A Cost-Effective and Scalable LoRa Sensor Network for Real-Time Hyperlocal Microclimate Monitoring

Urban microclimate monitoring is often limited by the high cost of weather stations, restricting the spatial density needed to capture fine-scale temperature variations. This study presents an alternative low-cost LoRaWAN-based heat sensor, developed for real-time, hyperlocal monitoring. The battery-powered system utilizes an existing LoRaWAN network infrastructure and a community-based LoRaWAN platform, enabling flexible, wireless deployment on existing infrastructure such as lamp posts, without the need for charging cables, Wi-Fi or Ethernet connections. To ensure low setup complexity and minimal maintenance, the sensor employs Over-the-Air Transmission (OATT), allowing automatic network connection and re-connection without manual configuration. With a typical accuracy of ±0.2°C, the system is designed to provide long-term, high-spatial, and high-temporal resolution data for urban climate research.
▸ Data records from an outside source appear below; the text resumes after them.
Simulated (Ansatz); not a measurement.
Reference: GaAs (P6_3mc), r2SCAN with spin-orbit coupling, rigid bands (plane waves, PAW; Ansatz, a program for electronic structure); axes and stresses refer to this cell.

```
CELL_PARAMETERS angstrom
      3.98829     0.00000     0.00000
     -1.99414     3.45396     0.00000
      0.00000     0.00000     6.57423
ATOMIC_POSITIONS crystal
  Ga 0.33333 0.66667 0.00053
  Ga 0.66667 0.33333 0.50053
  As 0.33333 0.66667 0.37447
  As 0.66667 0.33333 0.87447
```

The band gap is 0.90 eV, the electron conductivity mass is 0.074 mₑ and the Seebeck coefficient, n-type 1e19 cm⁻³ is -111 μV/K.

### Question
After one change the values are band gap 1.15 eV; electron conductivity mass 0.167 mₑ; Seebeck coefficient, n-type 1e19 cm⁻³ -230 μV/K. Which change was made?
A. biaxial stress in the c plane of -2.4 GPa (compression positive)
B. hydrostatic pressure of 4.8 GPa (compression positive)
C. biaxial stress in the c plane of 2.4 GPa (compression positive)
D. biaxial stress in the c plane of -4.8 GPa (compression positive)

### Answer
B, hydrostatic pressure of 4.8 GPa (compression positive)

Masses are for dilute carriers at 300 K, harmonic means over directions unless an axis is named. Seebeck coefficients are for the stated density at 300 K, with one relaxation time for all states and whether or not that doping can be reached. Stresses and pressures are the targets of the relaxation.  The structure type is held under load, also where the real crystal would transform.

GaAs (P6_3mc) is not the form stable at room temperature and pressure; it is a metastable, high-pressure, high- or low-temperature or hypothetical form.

The paper explores a one-year deployment in East London, involving eight bespoke sensors alongside twenty-four commercial systems with the aim of determining their accuracy, agreement and communication. Results demonstrated a high level of measurement accuracy (Pearson R² = 0.999, mean temperature difference of 0.13°C, within ±0.5°C propagation error well within the combined quoted uncertainties of ±0.4°C). The real-time transmission capability mitigates data loss risks from hardware failures or extreme weather events, a key limitation of traditional data loggers. However, the commercial system’s longer battery life makes it a useful supplementary tool in areas with limited network coverage.

The deployment looks to validates the sensor devices as a cost-effective alternative to conventional weather stations, supporting the development of London’s first low-cost, real-time microclimate monitoring network. By addressing critical data gaps in urban heat island research, the findings highlight the feasibility of affordable, scalable sensor networks for high-resolution urban climate studies, sensor-based model validation, climate adaptation planning, and heat mitigation strategies. The study advances the role of low-cost, city-wide sensor networks in urban climate research, demonstrating their potential for real-time environmental monitoring at scale.